What Oil Should I Use?
by Francis Robinson
I keep seeing this question pop up over and over again in discussion groups all over the web. As with many things there are often several right answers and a few wrong ones.
Some purist I'm sure will disagree to no end with what I will tell you but most of us out here in the real world don't really care do we ? Some of them only bring their noses down out of the air long enough to look down them anyway. If you are like me you are only doing this old tractor stuff because you enjoy it. You will find that in general, "old tractor" buffs are a great bunch of people and more than willing to help you any way they can. I would give you a brief warning about advice from someone who may be more of a novice than you are, if possible get several answers and "average them out". Most discussion group answers are really good but I have seen a few where their "BS" didn't indicate a college degree.
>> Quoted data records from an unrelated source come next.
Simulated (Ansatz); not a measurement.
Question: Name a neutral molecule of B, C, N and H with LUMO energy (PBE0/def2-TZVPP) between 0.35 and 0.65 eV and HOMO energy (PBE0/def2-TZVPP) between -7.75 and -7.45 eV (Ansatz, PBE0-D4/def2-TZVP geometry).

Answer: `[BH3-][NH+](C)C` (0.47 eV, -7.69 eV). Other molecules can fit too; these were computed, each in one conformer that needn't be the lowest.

On to the slippery subject, one reason I mentioned the purist is that the lubricants called for in most old tractor manuals were simply the very best recommendations they could make at the time of manufacture and many of the products we have available today just didn't exist. Had todays products been available then, not only would the manufactures have recommended them, they would have been thrilled by todays quality.
"Can I use detergent oil in my 1945 Farmall "?
Of course you can ! In fact if you don't, I may have to come by your house and smack you up the side of your head with a board ! Very early detergent oils had a few problems but those were eliminated over forty years ago. ALL four cycle engines in normal use today should be running with detergent oil. Yes even lawn mower engines. Non detergent oils belong in your oil can. The detergent helps to keep the contaminates in suspension in your oil so they drain out when you change oil. I have farmed for many many years and have operated businesses repairing automotive and small engines and I have always been amazed at the number of "old wives tales" that otherwise intelligent people in the business buy into.
"Joe Blow said if I put oil made for a diesel in my gas engine it would ruin it".
Nonsense ! Forget what Joe's grandmother heard at the quilting bee and think a minute. Do not diesel engines and gasoline engines both use basically the same pistons, rings, rod and main bearings ? Does not the oil perform the same function of lubrication and cooling in both ? Now for the clincher, in case you have not been watching, do not the oil companies now rate their premium oils for both services as well as turbo service ? Your gas engine has a compression ratio of anywhere from 5:1 to 8:1 while a diesel engine runs from 13:1 up to 18:1 and so needs to use only a premium oil to protect it better. The diesel service oil also needs to be higher detergent in order to suspend the carbon particles inherent to their operation. Turbo approved oils must be tough enough to hold up in the extreme temperatures and ultra high shaft RPMs inside the turbo charger unit. Don't let "Joe Blow" tell you it will harm your old tractor. Buy the best and change it often, it will save you money.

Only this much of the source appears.